YouTube expands Live Streaming feature to more accounts

YouTube began experimenting with live streaming a few years ago, offering it to show a few big events as they happened. In 2010, the feature was expanded a tad to a few networks, with plans to expand it again in the future. It has been a slow process, but the offering is being expanded again, this time to a wider range of users who have "eligible accounts." Along with the expansion is a tool to give users a thumbs up or down about whether they qualify.

In addition to being in good standing, the YouTube channel must have a minimum of one thousand subscribers. The sticking point, however, is that neither of the two alone seem to guarantee that you'll be granted access to the feature, instead making you eligible to apply for it. Says YouTube, after enabling the Live button, users will gain access to the feature "in the following weeks," all of which is a rather obtuse explanation of the expansion.

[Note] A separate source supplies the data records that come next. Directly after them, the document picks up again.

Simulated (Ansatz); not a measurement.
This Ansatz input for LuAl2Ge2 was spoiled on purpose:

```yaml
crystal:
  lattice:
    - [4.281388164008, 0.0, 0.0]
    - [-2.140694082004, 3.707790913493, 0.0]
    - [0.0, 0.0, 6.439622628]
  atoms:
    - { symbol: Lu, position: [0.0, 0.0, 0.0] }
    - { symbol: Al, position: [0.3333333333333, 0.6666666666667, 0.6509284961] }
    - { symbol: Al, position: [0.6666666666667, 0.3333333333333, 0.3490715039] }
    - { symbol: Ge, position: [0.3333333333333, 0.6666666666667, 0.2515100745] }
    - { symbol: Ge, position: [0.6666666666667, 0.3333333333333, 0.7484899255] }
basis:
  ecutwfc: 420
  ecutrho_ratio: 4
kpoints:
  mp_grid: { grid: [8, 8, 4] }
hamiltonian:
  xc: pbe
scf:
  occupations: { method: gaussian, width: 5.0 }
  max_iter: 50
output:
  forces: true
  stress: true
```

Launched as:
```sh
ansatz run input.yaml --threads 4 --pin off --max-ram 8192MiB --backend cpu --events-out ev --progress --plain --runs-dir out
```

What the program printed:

You can find out rather quickly if you meet the requirements by heading into the Account Features page and scrolling to the bottom of the listing. At the end of the list is the "Live" feature with a radio button. If you see a clickable button that says "Enable," you'll eligible to apply. If you're not for whatever reason, such as bad standing or too few subscribers, you'll see the following instead:

There are three categories in which an account is monitored for good or sub-par standing: Community Guidelines, Copyright Strikes, and Content ID Claims. All three are likewise listed on the Account Features page, each with a radio button and rating next to it. All three radio buttons must display a green light and the phrase "Good Standing."

YouTube specifies the standards for gaining – and remaining – in good standing in its Community Guidelines. If you are granted the live streaming feature, you'll be able to use any live video stream, with the ability to implement various camera angles, advertisements, slates, and close captioning. The live streams are supported across multiple devices, and can be watched from a computer, tablet, or smartphone.